Coverfly exists to make sure that talented emerging writers have the skills and support they need to get discovered and hired in Hollywood. The Career Lab is our way to share that knowledge outside of the typical centers of the entertainment industry. If you have a few polished scripts, have a good understanding of the industry, and are looking to get signed by an agent or a manager, this virtual lab is for you!

This event is not meant for beginner writers, but is open to anyone, anywhere and is donation-based. Bring your questions and your game-day focus, because this is where you learn strategies and tools to catapult your career to the next level. Below you’ll find more details on the format of the event, and bios for the speakers. We hope you can join us!

PROGRAMMING SCHEDULE:

11:00am - 11:15am: Preparing for Success, with the Coverfly Development Team

Our team starts-off the day with tips and recommendations on how to make the most of the program.

11:15am - 12:15pm PANEL 1: “Perfecting your Brand” 

How do you best present yourself to the industry? How do you know what they’re looking for? This panel covers best practices on everything from branding to bios and loglines, with special focus on personal experience of what works and what to avoid.

Speakers:
Monica Macer
Monica Macer is a screenwriter, Exec. Producer, and Showrunner of Korean and African American descent. She has written for some of the most acclaimed television series over the last 15 years, including LOST and QUEEN SUGAR. Most recently, Macer served as showrunner and executive producer of Netflix’s Latinx dramedy, GENTEFIED. Additional writing and producing credits ranging from PRISON BREAK (FOX) to TEEN WOLF (MTV), NASHVILLE (ABC) to DECEPTION (NBC), and THE BREAKS (VH1). As showrunner of Queen Sugar’s second season, Macer was tapped as one of Variety’s 10 Writers to Watch. She currently serves on the Motion Picture Television Fund’s (MPTF) NextGen board and is a co-founder of the newly minted organization, Korean American Leaders in Hollywood. Additionally, Macer is a 2020 Coalition of Asian Pacific (CAPE) Writing Fellows Mentor.

Eric Fineman, Senior Vice President, Pascal Pictures
Eric Fineman is a Senior Vice President at Pascal Pictures where he has worked since 2018. Before that, he was a Vice President of Production at Columbia Pictures working on such films as: VENOM, SPIDER-MAN:HOMECOMING, MIRACLES FROM HEAVEN, GOOSEBUMPS, INFERNO, along with many others.

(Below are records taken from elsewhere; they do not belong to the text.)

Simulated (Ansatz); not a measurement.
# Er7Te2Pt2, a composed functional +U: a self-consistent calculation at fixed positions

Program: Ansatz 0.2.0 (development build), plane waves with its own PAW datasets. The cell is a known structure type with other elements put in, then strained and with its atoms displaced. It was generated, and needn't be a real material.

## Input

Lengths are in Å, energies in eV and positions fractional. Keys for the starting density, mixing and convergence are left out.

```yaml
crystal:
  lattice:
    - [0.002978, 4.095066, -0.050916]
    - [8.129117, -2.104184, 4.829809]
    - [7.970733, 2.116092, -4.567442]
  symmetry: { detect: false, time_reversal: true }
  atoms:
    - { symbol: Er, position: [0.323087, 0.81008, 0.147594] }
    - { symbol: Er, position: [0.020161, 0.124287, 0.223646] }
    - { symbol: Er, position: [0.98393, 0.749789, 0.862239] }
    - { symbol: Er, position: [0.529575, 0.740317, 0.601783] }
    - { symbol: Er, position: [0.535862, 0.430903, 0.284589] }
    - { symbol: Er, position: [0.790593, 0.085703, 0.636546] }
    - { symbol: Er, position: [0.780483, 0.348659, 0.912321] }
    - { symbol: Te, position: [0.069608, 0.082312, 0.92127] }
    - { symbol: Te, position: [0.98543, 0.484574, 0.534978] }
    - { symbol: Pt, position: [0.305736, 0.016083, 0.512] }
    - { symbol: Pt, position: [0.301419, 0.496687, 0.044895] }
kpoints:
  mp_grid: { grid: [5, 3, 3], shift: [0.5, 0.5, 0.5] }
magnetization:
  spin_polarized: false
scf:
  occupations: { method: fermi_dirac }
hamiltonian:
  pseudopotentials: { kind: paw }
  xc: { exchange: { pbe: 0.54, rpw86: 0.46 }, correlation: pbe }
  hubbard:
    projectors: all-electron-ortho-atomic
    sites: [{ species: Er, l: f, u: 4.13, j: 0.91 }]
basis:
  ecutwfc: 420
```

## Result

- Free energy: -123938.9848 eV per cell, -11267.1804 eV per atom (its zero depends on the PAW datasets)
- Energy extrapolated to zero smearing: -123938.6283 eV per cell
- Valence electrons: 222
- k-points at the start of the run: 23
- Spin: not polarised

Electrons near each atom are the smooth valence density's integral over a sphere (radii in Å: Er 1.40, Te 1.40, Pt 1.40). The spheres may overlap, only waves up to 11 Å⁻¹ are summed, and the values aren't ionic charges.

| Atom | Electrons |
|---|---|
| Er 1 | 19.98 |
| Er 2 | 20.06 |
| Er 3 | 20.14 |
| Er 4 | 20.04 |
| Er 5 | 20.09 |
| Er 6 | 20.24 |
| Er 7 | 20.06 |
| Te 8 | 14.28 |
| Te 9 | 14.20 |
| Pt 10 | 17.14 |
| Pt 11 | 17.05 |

David Rambo, TV Writer and Playwright
David Rambo has written some of the most popular television of the last twenty years, including CSI: CRIME SCENE INVESTIGATION, V, NYC-22, REVOLUTION, the record-smashing premiere season of EMPIRE, the TNT series WILL, CLAWS, and the upcoming Netflix drama TINY PRETTY THINGS. He is the author of the plays THE LADY WITH ALL THE ANSWERS (off-Broadway Cherry Lane Theatre starring Judith Ivey; Lortel nomination), GOD'S MAN IN TEXAS, THE ICE-BREAKER, BABBITT, an all-new book for Lerner and Loewe’s PAINT YOUR WAGON, and THE TUG OF WAR. His work has been widely produced at theatres throughout the country, including The Old Globe, Actors Theatre of Louisville, Geffen Playhouse, Denver Center Theatre, Alliance Theatre and Pasadena Playhouse. In addition, he adapted several classic screenplays for live performance, including ALL ABOUT EVE, CASABLANCA, ADAM'S RIB and SUNSET BOULEVARD, produced at the Hollywood Bowl with John Mauceri conducting Franz Waxman’s Oscar-winning score. He holds an Honorary Doctorate from the University of N. Carolina School of the Arts.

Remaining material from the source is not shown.